Saturday, 20th April 2024 08:56
Home / Features / Don’t muck a winner! Learning an important poker lesson the hard way

Earlier this week we were answering the question “Who shows first?” with a discussion of the showdown rule in poker. When action completes on the river, which player shows cards first?

Kudos if you know the answer already. If not, you can check that post and then return here for a hand in which the showdown rule may have actually affected the outcome of the hand.

As it happens, the PokerStars video team recently shared this one on their YouTube channel. They titled it “One of the Biggest Lessons in Poker,” and indeed it does teach us something important.

The Hand

The hand took place at EPT Barcelona back in 2010 (Season 7) and comes from the Main Event final table. It involves the two big stacks at the time, Germany’s Giuseppe Pantaleo and Jesús Cortes Lizano of Spain.

It’s a little over an hour into the final day. From a starting field of 758 entries, just eight players remain.

With the blinds 40,000/80,000, it folds around to Pantaleo who opens to 165,000 with J♦ 8♠ .

Cortes calls from the big blind with J♥ 10♥ , making the pot 400,000, and the flop comes 2♣ Q♠ 6♣ . Both players check.

The turn brings the Q♣ , and this time Cortes decides to try and claim the pot with a 230,000 bet. However Pantaleo calls.

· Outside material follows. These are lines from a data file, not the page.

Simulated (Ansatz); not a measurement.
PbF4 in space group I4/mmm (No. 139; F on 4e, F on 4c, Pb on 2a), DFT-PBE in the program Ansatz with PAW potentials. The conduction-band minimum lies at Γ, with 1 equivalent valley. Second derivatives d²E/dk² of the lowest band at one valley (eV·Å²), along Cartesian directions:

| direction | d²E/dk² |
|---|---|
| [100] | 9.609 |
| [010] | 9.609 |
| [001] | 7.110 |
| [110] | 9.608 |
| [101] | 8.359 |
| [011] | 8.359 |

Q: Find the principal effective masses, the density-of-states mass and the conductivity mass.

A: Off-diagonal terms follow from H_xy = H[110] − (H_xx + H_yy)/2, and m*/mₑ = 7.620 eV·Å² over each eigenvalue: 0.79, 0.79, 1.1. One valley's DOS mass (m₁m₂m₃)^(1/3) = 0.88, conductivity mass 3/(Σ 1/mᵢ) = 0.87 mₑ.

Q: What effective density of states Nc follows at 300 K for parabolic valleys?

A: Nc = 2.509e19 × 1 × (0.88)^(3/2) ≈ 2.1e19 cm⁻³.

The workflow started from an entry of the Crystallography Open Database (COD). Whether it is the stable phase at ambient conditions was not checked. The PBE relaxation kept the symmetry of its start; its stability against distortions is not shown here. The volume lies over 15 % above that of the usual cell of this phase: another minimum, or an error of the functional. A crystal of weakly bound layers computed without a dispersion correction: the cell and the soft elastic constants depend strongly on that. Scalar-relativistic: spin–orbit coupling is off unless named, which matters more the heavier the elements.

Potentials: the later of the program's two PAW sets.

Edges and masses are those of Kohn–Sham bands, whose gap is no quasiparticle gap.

Partnering with James Hartigan for the commentary, William Reynolds surmises Pantaleo’s call to be part of an apparent plan to “float” the turn and try to steal the pot on the river.

With the pot up to 860,000, the river 2♥ puts two pair on the board. “They both have the same hand, queens and deuces with a jack kicker,” explains Hartigan.

Cortes bets again, this time 330,000, and following through on that plan Pantaleo indeed raises to 790,000.

It’s a tough spot for Cortes. In fact, Reynolds suggests he can’t simply call with his two pair and jack-high, but would have to reraise to continue. However Cortes does just call.

Time for the showdown. Take a look to see what happens:

The Lesson

Going back to the showdown rule, in this case there was betting on the river, which means the last “aggressor” is the one who is supposed to show first. That would be Pantaleo who raised, and that would also be why Cortes waits to see Pantaleo table his hand first.

(Incidentally, if the action had gone check-check on the river, Cortes would be the one to show first.)

But Pantaleo didn’t table his cards. He tossed them face down to the dealer, mucking his hand. Cortes won the whole pot, when it would have been a split pot had Pantaleo shown his hand. In the moment, Pantaleo had to have believed Cortes had something better than his jack kicker to go with the two pair on the board.

The fact that Pantaleo had to show his hand first probably mattered here. If Cortes had shown his hand first, Pantaleo undoubtedly would have also shown his and collected half the pot. But Cortes didn’t have to show first, and therefore benefited from Pantaleo’s decision to muck.

As we were saying before, if you have any doubt at all about whether or not your hand might be a winner, be sure to show those cards!